The portable electronic device 20 may be any type of portable electronic device having a short-range wireless antenna 40 that is sized to send and receive short-range wireless communication associated with the GATT based protocol. The short-range wireless communication is used to exchange data over relatively short distances such as, for example, the Bluetooth protocol conforming to IEEE Standard 802.15. The short-range wireless antenna 40 is in communication with the second control module 24, where the second control module 24 includes transceiver circuitry for communication with the short-range wireless antenna 40.

When the portable electronic device 20 initiates a communication with the vehicle 30 (e.g., to remotely start the vehicle), the portable electronic device 20 transmits a wireless BLE signal, which is received by the antenna 72 of the second control module 24. The portion of the software stack 50 for the second control module 24 processes the signal. In an embodiment, the wireless signal is converted to a GATT-based signal, as will be described further in FIG. 3.

The wireless client 62 then sends the processed/converted signal (GATT-based signal) to the wireless client 64 of the first control module 22 via respective antennae 73 and 44 using BT communication protocols. The GATT abstraction layer 66 processes the signal to determine an associated GATT service. The embedded application 80 implements the function (e.g., remote vehicle start) required by the signal.

In a reverse fashion, the single mode device 22 can communicate with the portable electronic device 20 via the dual mode device 24.

Thus, as indicated above, the shared software stack 50 enables a single mode device to constructively function as a dual mode device with respect to various vehicle functions.

Turning now to FIG. 3, a process for implementing the wireless communications support between the vehicle 30 and the portable electronic device 20 will now be described in an embodiment. The process of FIG. 3 assumes that a software stack 50 is shared among the first and second control modules 22 and 24, respectively, of the vehicle 30 and that the first control module 22 is configured as a single mode device.

At step 302, the second control module 24 receives a signal from the portable electronic device 20 to perform a vehicle function. The signal is transmitted as a BLE signal between antennae 40 and 72. The wireless radio 74 receives the signal and interprets the signal through the GATT 58. At step 304, the software stack 50 on the second control module 24 processes the signal. This processing may include converting the signal to a GATT-based signal. The converting may be implemented using various techniques. For example, in one embodiment, the wireless-to-GATT application 60 converts the signal into a payload of a Wi Fi message (e.g., wrapping BT GATT protocol into Wi Fi). In an alternative embodiment, the wireless-to-GATT application 60 extracts the GATT payload from the signal and passes the payload to a Wi Fi IP packet.

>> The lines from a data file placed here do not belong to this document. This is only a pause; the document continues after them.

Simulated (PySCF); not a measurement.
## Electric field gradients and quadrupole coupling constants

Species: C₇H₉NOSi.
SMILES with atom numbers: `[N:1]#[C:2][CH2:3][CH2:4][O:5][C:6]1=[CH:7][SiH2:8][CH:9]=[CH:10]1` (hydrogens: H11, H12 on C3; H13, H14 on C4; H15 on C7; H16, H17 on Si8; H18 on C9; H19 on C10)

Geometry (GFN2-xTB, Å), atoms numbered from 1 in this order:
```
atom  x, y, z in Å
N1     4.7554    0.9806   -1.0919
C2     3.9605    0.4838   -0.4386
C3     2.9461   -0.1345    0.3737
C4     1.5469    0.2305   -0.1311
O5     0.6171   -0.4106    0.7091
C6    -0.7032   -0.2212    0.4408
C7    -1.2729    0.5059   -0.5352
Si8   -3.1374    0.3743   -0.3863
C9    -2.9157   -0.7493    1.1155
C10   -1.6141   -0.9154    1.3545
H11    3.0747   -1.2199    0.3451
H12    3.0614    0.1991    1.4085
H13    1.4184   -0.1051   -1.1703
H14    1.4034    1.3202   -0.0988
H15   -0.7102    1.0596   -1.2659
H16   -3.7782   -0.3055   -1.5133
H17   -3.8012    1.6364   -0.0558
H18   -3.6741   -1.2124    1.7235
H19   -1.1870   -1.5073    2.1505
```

At step 306, the processed signal is sent from the second electronic control module 24 to the first control module 22. The signal may be delivered through corresponding wireless clients 62 and 64 and respective antennae 73 and 44. At step 308, the first control module 22 converts the processed signal. For example, the GATT abstraction layer 66 receives the GATT message within an IP packet and extracts the GATT message from the packet. Alternatively, the GATT abstraction layer 66 receives the Wi Fi IP packet and extracts the GATT payload from the Wi Fi IP packet. In either alternative, the message is then forwarded to the embedded application 80. At step 310, the first electronic control module 22, through the embedded application 80, implements the function specified by the signal and/or updates information pursuant to the signal.

While the invention has been described with reference to exemplary embodiments, it will be understood by those skilled in the art that various changes may be made and equivalents may be substituted for elements thereof without departing from the scope of the invention. In addition, many modifications may be made to adapt a particular situation or material to the teachings of the invention without departing from the essential scope thereof. Therefore, it is intended that the invention not be limited to the particular embodiments disclosed, but that the invention will include all embodiments falling within the scope of the application.

Claims

1. A system for communicating with a portable electronic device, the system comprising:

an electronic control module including operative logic when implemented, the electronic control module in communication with the portable electronic device using a generic attribute profile (GATT);

a first portion of a GATT-based stack including logic for transforming GATT-based communications into a second communication protocol, the first portion of the GATT-based stack configured for the electronic control module;

another electronic control module including operative logic when implemented, the other electronic control module in communication with the electronic control module by the second communication protocol; and

a second portion of the GATT-based stack including an application that communicates by a GATT-based profile, the second portion of the GATT-based stack configured for the other electronic control module.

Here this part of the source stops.